MarketPlace

Three ways to better understand your consumers

MAN

By watching the type of content that your target audience regularly enjoys you may get to understand how those brain neurons fire up when they are entertained. FILE PHOTO | NMG

To convince people to change their minds, you should get into their brains as much as possible for two good reasons. The first is to understand how they think and what state of mind they are in, and the second is to discover the triggers you need to pull to get them to act in a predetermined way.

In my induction into advertising I was instructed to get into people’s minds as a habit of nature and it was then that I understood why the industry is viewed with so much suspicion. I like to think that what we do is in the field of ‘persuasion’. The haters on the other hand will call it deception, manipulation, trickery and even sorcery.

In truth, every advertising agency worth its salt has its secret sauce, the special ingredient to delivering spectacular results for their clients. Personally, I prefer to shy away from the ivory tower, the one where many creative minds ascend to congregate and indulge in academic or intellectual matters that are highly cerebral.

If you are unfamiliar with the ivory tower, I would love to give you the grand tour. The ivory tower is housed in many boardrooms where communication specialists converge to isolate themselves from the maddening crowd.

In it they conjure advertising and promotion initiatives for the very target audiences they intend to influence even though the view of the world from the tower is usually obscure.

The downside of the ivory tower is that most of the brilliant ideas devised therein will never resonate with the intended group for obvious reasons.

It’s a wonder why so many creatives still visit the ivory tower with all its faults but perhaps with the incessant client pressure it may be the only place that offers solace for the imaginative mind. The alternative though, requires a grounded approach that takes more time and sharpens instincts.
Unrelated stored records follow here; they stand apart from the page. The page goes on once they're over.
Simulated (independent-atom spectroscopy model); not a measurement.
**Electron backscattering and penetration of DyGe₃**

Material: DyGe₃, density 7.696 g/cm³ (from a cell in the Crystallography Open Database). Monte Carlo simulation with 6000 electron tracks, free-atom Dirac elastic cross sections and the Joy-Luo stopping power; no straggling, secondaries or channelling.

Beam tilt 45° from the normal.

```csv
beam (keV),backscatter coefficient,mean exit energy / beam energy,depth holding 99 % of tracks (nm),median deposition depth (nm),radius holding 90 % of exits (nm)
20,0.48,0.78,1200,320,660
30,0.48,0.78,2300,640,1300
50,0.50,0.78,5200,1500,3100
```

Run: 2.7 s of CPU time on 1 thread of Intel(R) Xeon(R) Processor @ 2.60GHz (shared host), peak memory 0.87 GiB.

We usually start by roaming the streets with our eyes wide open. The Holy Book says that Wisdom stands at the city gates distributing insights for all to see and hear, but most people treat her like those merchandisers that distribute flyers in the traffic – they roll up their windows.

Everyday, consumers are making thousands of decisions about where to go, what to buy and other ways of spending their money, and we’ve made it a habit to observe them when they do so in public.

In the supermarkets, in the restaurants, at the petrol station and in the stadiums, we watch and listen for identifiable patterns that inform our campaign planning and helps to develop wining strategies.

The second thing we do is to regularly connect with men and women from every walk of life. To do this you must truly be interested in people so that you can find common ground and hold lengthy conversations. It is in this interaction, with a bias to listening, that you will derive powerful insights about them and their lives.

Finally, to get a glimpse into people’s minds, you must increase your tolerance to a variety of content. Yes, you must watch those Latino telenovelas, the violent World Wrestling Entertainment, or the bible thumping gospel hour, however disposed you are to that type of viewing.

By watching the type of content that your target audience regularly enjoys you may get to understand how those brain neurons fire up when they are entertained.

Therefore, in order to generate the kind of insight that feeds advertising initiatives and makes cash registers ring around the clock, consider roaming the streets with your eyes open, connecting with people from every walk of life and increasing your content tolerance.